Notice the sneer that Graham merely wants to “generate headlines” with his statement, as if it’s outlandish to argue that a terrorist murdering our ambassador or a terrorist bombing on the streets of Boston constitute “going backwards on national security.”
Then notice that Yellin asks about the intelligence before the bombing, and Obama responds by citing the work of law enforcement after the bombing.
Thirdly, Obama declared about his signature health care reform, “ A huge chunk of it has already been implemented. And for the 85 to 90 percent of Americans who already have health insurance, they’re already experiencing most of the benefits of the Affordable Care Act even if they don’t know it. Their insurance is more secure.”
Jonathan Weisman of the New York Times responded, “Obama’s claim that folks who have insurance now have already gone through the ACA implementation is just not right. Lots of issues left.”

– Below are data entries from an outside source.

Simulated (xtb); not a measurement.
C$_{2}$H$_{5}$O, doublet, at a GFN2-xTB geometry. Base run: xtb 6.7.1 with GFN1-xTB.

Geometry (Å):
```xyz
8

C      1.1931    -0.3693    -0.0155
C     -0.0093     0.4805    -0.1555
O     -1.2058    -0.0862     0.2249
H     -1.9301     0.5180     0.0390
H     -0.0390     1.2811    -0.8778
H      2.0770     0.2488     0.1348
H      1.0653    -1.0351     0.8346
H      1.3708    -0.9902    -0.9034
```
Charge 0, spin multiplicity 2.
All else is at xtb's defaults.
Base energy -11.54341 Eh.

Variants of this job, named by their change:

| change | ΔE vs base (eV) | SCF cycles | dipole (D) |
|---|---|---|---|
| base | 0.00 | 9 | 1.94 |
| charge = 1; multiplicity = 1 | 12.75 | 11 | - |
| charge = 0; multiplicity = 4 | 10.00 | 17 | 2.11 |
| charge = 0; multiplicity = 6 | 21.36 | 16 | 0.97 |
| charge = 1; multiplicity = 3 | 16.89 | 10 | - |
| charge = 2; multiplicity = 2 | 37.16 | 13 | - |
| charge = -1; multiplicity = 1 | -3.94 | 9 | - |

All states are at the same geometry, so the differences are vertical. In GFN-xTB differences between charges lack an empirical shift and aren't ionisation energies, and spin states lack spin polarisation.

The tax penalty for not having insurance isn’t in effect yet. Businesses may still decide to drop coverage and pay the fines (for some companies, it may actually be cheaper to pay the fines). We’re seeing companies try to shift as many employees as possible to less than 30 hours a week. As Inc. put it:
The law’s new mandates–such as requiring insurers to cover preventive care at 100 percent–could drive rates higher. And small employers that buy insurance through the newly created Small Business Health Options Programs, or SHOP exchanges, may find higher costs once they are lumped in with a general-population risk pool.
And as for that claim that your health insurance is “stronger,” perhaps the president meant, “more expensive”: “Premiums could increase by an average of 30 percent for higher-income people in California who are now insured and do not qualify for federal insurance subsidies, the study said.”